The Original Beck Map with the Modern Network

This creation by Arturs D, a volunteer at the London Transport Museum, is a faithful transplantion of the original c.1933 H.C. “Harry” Beck London tube map, the first to show the network as a diagram with rigid lines and corners – to the modern day network. The official Transport for London map is itself the modern successor to the Beck original, however over time it has evolved in design – from the coloured diamond interchanges being replaced with black circles, to the increasing clutter of adding several non-tube networks (DLR, Trams, TfL-managed heavy rail and now riverbus stops), station note “daggers” and accessibility markers.

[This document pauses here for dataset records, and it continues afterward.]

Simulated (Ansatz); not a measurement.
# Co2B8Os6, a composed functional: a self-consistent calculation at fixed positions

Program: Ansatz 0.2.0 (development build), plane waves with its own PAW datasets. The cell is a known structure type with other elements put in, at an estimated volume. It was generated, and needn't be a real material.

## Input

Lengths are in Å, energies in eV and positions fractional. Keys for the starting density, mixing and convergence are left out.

So, taking this step back to the simple, revolutionary “circuit board” design, but incorporating the changes to the tube itself, is a breath of fresh air. Arturs has taken great care to keep the original look and feel of the 1933 map, with its varying colours and some cartographic inconsistencies. Sure, you could fix these, but then it wouldn’t be a homage to the original, and the temptation to over-detail would be there.

The “Under Consideration” for the proposed extension of the Bakerloo line is a nice touch, and the Northern Line extension is included too – again, both echoing the style of the original.

The distinctive overall tone produces something which the modern traveller can use while giving it an instant vintage “wall art” appeal too. How brilliant would it be if TfL released this as one of their “official” maps?